Over the past few months, I wrote a kind of crappy program. Now I need to make additions to that program and there are a lot of internals about the program that I need to recall in order to be able to implement the additions efficiently and robustly. This is not a world I want to continue to live in, so my crappy program requires some sort of improvement. I looked to Amazon for a book with the answers on “what specifically to do”. Based on its cover, title, and reviews, I ended up with the book Clean Code: A Handbook of Agile Software Craftsmanship, put together from multiple authors by a guy who refers to himself as “Uncle Bob” (real name Robert C Martin). The book is frankly a big part of the answer I was looking for.
I don’t know a whole lot about Uncle Bob, but he seems to be very experienced with designing, writing, maintaining, refactoring, etc. large Java projects. He also is very well-read on modern software engineering, but for the first quarter of the book, manages to stay away from the over-use of terminology I’m not familiar with. After that it goes into things like agile, test driven development, behavior driven development, cohesion, object oriented programming patterns (e.g. Gang of Four), plain old Java objects, data access objects, etc. that I don’t have much familiarity with. He also talks about his conversations with (the only) guys in this arena that I have heard of, including Fred Brooks and Martin Fowler.
His writing tone can be characterized as follows
- I have read and written sooo much more code than you
- Over time, I have taken the time to think about the best way to make the code ‘clean’

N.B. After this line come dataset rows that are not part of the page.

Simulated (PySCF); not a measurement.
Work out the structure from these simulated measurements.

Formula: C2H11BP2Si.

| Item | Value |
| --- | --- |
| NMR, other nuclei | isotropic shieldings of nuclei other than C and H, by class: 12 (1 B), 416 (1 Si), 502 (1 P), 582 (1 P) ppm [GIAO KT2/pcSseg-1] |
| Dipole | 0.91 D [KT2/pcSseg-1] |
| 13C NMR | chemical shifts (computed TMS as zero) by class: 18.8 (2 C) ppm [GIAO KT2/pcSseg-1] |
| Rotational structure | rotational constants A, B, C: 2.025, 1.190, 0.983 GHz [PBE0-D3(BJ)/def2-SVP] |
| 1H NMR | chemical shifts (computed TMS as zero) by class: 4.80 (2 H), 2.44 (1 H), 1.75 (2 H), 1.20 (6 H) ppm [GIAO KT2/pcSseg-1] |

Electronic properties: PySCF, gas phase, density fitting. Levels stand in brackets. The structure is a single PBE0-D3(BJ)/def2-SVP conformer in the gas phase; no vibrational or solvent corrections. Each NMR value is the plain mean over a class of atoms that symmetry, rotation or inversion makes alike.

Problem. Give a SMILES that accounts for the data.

- Herein, I shall share with you what I have learned
- I’ll use the best didactic methods I can think of
- I hope you benefit as much as possible from my wisdom
His main didactic method can be characterized as
- Here is an example of some bad code
- This is how it goes wrong
- This is why that is bad
- Let’s improve it in these areas
- Here is the improved code
- Note how this new code doesn’t have the flaws of the previous
So far I have read perhaps ½ of the book, and I have already come up with and partially implemented a design for my problematic program that is so much better than the old design, and a rough prototype implementation is already running, and I have much more “direction/vision” for how it is going to progress. That shows me that the Clean Code book has produced an incredible return on investment.
The main thing I have understood from the book is that parts of programs should do what they say they do. Put most briefly, there are two parts of making that possible
- Components should be simple enough to be described by just a few words
- The name of a component should be the few words that describe it
It is embarrassing to say that I never thought of that myself, but the truth is I didn’t, and that is reflected all-too-obviously in the program that I wrote. I can come up with countless excuses for why I wrote the program that way, but that doesn’t fix the problem. The only way to fix the problem is to reorganize the program to conform to the above two rules.